This is right in the same vein as cookie stuffing, which Shawn Hogan went to prison for [1] [2]. Keep in mind that there is no "cookie stuffing" statute - he was charged with Wire Fraud - and using your position in the link chain to steal revenue from other affiliates seems to definitely fall under the definition of wire fraud. I can't imagine what lawyer told Bitly that this was a good idea given this precedent, but both they and Pinterest are doing it. I guess it's only illegal if you aren't a multi-billion dollar startup.
I don't think it's really the same. The cookie stuffing case was about generating affiliate revenue from people who never actually clicked on a link to eBay. This is just about making non-affiliate Amazon links into affiliate links.

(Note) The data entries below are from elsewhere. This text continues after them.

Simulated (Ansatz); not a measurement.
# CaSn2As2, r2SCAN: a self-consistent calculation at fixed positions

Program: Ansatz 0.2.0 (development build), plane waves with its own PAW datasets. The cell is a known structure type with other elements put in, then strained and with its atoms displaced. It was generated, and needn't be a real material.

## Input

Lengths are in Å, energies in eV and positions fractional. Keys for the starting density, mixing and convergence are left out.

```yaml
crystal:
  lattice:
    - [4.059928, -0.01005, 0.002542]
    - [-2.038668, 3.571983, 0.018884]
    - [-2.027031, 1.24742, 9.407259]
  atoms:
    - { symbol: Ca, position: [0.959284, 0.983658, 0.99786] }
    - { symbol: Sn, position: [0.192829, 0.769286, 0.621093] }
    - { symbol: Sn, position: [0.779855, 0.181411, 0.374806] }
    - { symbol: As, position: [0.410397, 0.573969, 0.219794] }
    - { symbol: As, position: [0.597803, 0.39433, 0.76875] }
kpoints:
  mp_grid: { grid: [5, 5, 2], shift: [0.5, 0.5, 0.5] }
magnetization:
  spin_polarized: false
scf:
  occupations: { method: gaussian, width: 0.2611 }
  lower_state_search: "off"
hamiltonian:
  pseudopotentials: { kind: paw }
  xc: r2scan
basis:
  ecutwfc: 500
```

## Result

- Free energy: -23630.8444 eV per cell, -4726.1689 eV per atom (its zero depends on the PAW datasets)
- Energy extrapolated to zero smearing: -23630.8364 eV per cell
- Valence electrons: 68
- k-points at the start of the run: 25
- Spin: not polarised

Also, Bitly and Pinterest probably got approval from Amazon for this scheme. Shawn Hogan misled eBay about what he was doing.
We have no idea if they received approval or not, but IMO the conduct is very similar. I also can't imagine that Amazon would say "sure, divert revenue from our affiliates into your own pockets without telling them". That sounds like an idea that any affiliate program manager would vehemently object to.
Horrible indeed. But sadly this is a common practice. Once I called out [1] the folks from Read It Later (now Pocket) for silently changing Amazon links. In their defense, at least they acknowledged and promptly "fixed" the API/policy in a couple of hours [2].
Another one that does the same is TabCloud Chrome Extension [3]. It scans all the tabs you saved, and stuff Amazon's affiliate links there. I fixed mine locally, but it's not a public license, so can't just fork and re-publish it.
Wow. I totally missed this. It's not a horrible deal... 5 months in prison for $10M or so. Still feels weird being criminally prosecuted for breaking a TOS.
Sure there is. The time might be hard to take, but if the price is right I'd celebrate the label. Of course many actions that would justify such a label are out of bounds on principle, but the label itself is irrelevant (the cash covers job effects, and other restrictions).
> I guess it's only illegal if you aren't a multi-billion dollar startup.
Amazon owes me > $40k after terminating my affiliate account for doing something similar in principle.
Their reasoning was that they felt the traffic I was driving in their direction was already going to be theirs, and that I was just injecting my affiliate commission into the process...as such, I was stealing from them.
IANAL nor an affiliate marketing expert, but if I ran an affiliate program I would make that against the rules. It at least goes against the intent of the program, which is to reward/incentivize people who send you business. Everyone clicking these links was already going to your site, so bit.ly as an affiliate generates zero extra dollars in sales.
Hey I'm just a guy. Maybe Amazon figures it's better to police affiliate links lightly or that a bit of a giveaway to SO isn't such a bad thing. If I ran an affiliate program I probably wouldn't allow that behavior.